I have another good book to share with you, dear readers. It is titled The Revenge of Analog: Real Things and Why They Matter by David Sax. The book chronicles the comeback of various analog mediums, including vinyl records, paper books, film photography, and board games, etc.

“The choice we face isn’t between digital and analog,” suggests Sax. “That simplistic duality is actually the language that digital has conditioned us to: a false binary choice between 1 and 0, black and white...The real world isn’t black or white. It is not even gray. Reality is multicolored, infinitely textured, and emotionally layered.”

As a writer the parts of the book that most interested me were the ones dealing with the renaissance of print, whether books, magazines, notebooks, etc. One analog item that stood out to me is the line of notebooks by Moleskine, an Italian company that resurrected iconic black notebooks in 1997 originally made in France and used by such literary greats as Ernest Hemingway.

Sax notes that paper is the first and oldest analog technology to be seriously challenged by digital. Yet Moleskine has succeeded to create a niche for itself through its (tangential) association with creative geniuses. “It is the defining paper object and brand of the Internet age, growing parallel to the digital technology that was supposed to supplant notebooks,” writes Sax.
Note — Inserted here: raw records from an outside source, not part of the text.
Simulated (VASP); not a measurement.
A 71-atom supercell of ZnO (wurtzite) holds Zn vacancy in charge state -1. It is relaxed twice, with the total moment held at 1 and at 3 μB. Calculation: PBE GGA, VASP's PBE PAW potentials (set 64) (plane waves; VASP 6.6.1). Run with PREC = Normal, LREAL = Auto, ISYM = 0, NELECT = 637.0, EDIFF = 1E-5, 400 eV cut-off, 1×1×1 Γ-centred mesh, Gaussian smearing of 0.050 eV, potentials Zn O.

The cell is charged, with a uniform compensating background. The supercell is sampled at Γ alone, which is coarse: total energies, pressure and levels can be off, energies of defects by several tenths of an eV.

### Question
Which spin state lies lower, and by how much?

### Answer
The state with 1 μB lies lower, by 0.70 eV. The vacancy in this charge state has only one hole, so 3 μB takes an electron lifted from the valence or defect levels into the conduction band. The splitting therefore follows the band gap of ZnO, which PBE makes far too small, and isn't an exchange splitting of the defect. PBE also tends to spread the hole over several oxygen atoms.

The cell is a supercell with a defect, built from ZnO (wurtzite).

I bought my first Moleskine at the Strand Bookstore, famous for its eight miles of bookshelves, in New York City about eight years ago. I had heard of the brand and even seen it in select stores but was moved to get my own after observing an artist sketching in one at the Morgan Library, also in New York (and it didn’t hurt that they were on sale).

There are cheaper notebooks on the market but Moleskine has managed to make the notebook “a symbol of aspirational creativity…a product that not only worked well as a functional tool, but that told a story about you,” adds Sax. So what do I write in my notebook, you ask? I jot notes, sketches, quotes, statistics, anecdotes, outlines, and other miscellanea that I think of recording to help me remember stuff. Long live analog!